I wanted to share this Christmas cake recipe with you before Christmas, but as it was a present for my dear old Dad, I’ve had to keep it on the down low. So I realise it maybe a little too late to start a Christmas cake this year, but maybe this might just inspire you to get baking nice and early next Christmas…
You’ll need (be warned, you’ll need quite a lot!):
For the Cake:
- 500g Luxury Dried Mixed Fruit
- 60g glace cheery
- 85ml Brandy (plus more for weekly feeds)
- 3 Eggs
- Zest of 1 Lemon
- Zest & Juice of 1 Orange
- 175g Butter
- 175g Dark Brown Sugar
- 1tbsp Black Treacle
- 175g of Self-Raising Flour
- 50g Ground Almonds
- 50g Walnuts
- 1tbsp Mixed Spice
For the Topping:
- 2tbsp Peach Jam
- 400g Ready-Made Marzipan
- 400g Icing Sugar
- 1tsp Lemon Juice
- 1 Egg White
Here’s what to do:
- Into a large bowl, remove the zest from your lemon and orange with a grater, then squeeze out the orange juice. Pour in your brandy, cover with cling film and leave to soak overnight.
- The next day, pre-heat the oven 150°C, grease and line a round cake tin with a removable base.
- With an electric mixer, beat the butter with the sugar and black treacle until light and fluffy. Then add the eggs to your mixture, one at a time and set to one side.
- Next grab yourself a new mixing bowl and combine the flour, ground almonds and mixed spice and stir thoroughly. Add your flour mixture to the prepared butter mixture, and fold in gently.
- Pour in yesterday’s brandy soaked fruit as well as the walnuts. Fold gently together until the mixture is throughly combined and then add to your prepared cake tin.
- Place in the centre of the oven, and bake for 2 hours or until golden brown and springy to touch. Use a skewer to test the cake – if there is still any wet mixture on the skewer bake for another 20 minutes until it comes out clean. The outside of the cake will look quite dark, so don’t panic about the additional baking time.
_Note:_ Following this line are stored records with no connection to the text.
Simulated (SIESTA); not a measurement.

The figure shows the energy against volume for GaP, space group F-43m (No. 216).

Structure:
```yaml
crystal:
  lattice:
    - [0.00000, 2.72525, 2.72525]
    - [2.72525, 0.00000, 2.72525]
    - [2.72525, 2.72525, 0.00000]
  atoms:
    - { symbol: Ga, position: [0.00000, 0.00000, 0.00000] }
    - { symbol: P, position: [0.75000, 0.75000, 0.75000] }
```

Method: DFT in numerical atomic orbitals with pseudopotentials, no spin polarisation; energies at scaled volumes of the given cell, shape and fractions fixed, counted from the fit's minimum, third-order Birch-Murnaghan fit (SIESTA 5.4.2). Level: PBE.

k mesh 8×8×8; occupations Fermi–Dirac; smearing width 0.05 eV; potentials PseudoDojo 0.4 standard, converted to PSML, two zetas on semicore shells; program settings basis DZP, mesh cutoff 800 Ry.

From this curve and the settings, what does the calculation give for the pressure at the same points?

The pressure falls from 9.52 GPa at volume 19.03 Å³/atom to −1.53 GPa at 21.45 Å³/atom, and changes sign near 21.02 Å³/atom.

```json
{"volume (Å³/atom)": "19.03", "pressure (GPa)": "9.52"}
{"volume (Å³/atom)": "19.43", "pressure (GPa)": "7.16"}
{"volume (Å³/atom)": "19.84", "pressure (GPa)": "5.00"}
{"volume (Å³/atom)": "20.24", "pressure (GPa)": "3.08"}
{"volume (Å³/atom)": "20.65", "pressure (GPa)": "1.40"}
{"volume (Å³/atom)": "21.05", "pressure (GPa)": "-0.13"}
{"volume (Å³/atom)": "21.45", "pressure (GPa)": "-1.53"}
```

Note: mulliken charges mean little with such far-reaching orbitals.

- When the cake is cooked, allow to cool for an hour in the tin and then turn out onto a wire rack. Using your skewer pierce the cake all over and add another tbsp brandy.
- Your cake can then be kept wrapped in foil or cling-film in a tin for up to 2 months (this is why it’s best to start early). Each week take out your cake and feed with 1tbsp of brandy to keep it moist and boozy.
Now it’s time for the fun bit… decorating..
- Warm the apricot jam to soften and brush over the whole cake to create a sticky layer.
- Dust the work surface with a little icing sugar, and roll out your marzipan. There’s lots of different ways to do this, but I found the easiest way was to roll out a huge piece of marzipan and attempt to cover the entire cake, smoothing it down to the cake surface as you go.
- You’ll be left with a couple of gaps, but just use little pieces of excess marzipan to fill them in. Then simply allow the marzipan layer to dry overnight in a cool place.
- The next day, beat the sifted icing sugar with the egg white and lemon juice until glossy.
Spread over the cake with a palette knife (the back of a spoon also works perfectly), forming soft, snowy peaks.
- Then decorate your Christmas cake with edible flowers, snowmen, silver balls or whatever else takes your fancy. I picked up my flowers and holly from eBay – they’re so many cute options on there!
Lastly allow to dry overnight, before storing away, wrapping up or cutting a slice.